Industrial licensing was abolished in all areas except about one and a-half dozen industries; thus nearly 80 per cent of the industry was relieved of the licensing framework.
The new policy catered for the greater disinvestment of government holdings of equity share capital of the public sector enterprises.
Areas earlier exclusively reserved for the public sector were pruned down and doors were opened for the participation of the private sector in the core and basic industries. The new policy retained only few areas such as railways, atomic energy, space etc from in the public sector domain that involved security and strategic concern.
While encouraging the private sector, the public sector too was granted greater autonomy and professional management with an objective to enhance competitiveness and profits. This was done by signing individual MOUs (Memorandum of Understanding) between the relevant Ministry and enterprise.

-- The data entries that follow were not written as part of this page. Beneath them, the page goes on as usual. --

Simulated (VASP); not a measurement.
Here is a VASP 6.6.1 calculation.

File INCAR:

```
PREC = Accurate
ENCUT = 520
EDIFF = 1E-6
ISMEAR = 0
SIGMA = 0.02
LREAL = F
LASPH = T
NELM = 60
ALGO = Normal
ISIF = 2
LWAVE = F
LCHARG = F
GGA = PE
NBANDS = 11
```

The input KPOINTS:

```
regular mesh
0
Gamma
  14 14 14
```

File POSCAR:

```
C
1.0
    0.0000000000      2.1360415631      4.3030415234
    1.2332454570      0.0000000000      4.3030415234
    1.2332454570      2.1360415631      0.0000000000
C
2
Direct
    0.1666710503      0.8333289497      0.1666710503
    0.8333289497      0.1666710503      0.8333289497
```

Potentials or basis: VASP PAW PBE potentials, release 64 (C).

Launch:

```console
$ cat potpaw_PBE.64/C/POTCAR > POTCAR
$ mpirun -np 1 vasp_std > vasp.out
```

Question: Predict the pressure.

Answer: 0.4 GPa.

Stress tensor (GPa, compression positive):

Foreign Direct Investment: In the past, the country had a closed economy with a rather faulty socialist agenda. Among other measures, the government also took several steps to attract foreign investment in India for the first time. The government notified a specified list of high technology and high-investment priority industries wherein foreign direct investment (FDI) was permitted up to 51 per cent foreign equity. This limit was progressively increased to 100 per cent for many industries in the following years.
To facilitate the process, the Foreign Investment Promotion Board (FIPB) had been set up to negotiate with international firms and approve FDI up to a specified limit in select areas. Many new industries have been added to this list over the years. Besides, necessary measures were also taken to promote foreign institutional investment (FII) in India.
Trade Policy Reforms: Several trade policy reforms were introduced with a focus on encouraging exports. Due importance was attached to the greater openness and transparency in procedures. Hence, the policy package was essentially an outward-oriented one. New initiatives inter alia included creating favourable environment for trade, needful impetus to export, reduction in the regulatory and licencing requirements of the foreign trade. The more important features of the new trade policy were as under:
Imports in India were regulated through a positive list of freely importable items till 1991. For the ease of trade, this was switched over to a limited negative list of items for import from April 1992. This paved way for free import of all intermediate and capital goods except few items in the restrictive negative list.
The new Trade Policy allowed the export and trading houses to import a wide range of items. With a view to promoting exports, the government granted permission up to 51 per cent foreign equity for the setting of trading houses.
The Chelliah Committee Report had recommended drastic reduction in import duties, say a peak rate of 50 per cent. The government took steps to gradually reduce such tariffs. In the very first federal budget of 1991-92, the government had reduced peak rate of the import duty from over 300 per cent to 150 per cent, and the tariffs were further eased out in the ensuing years.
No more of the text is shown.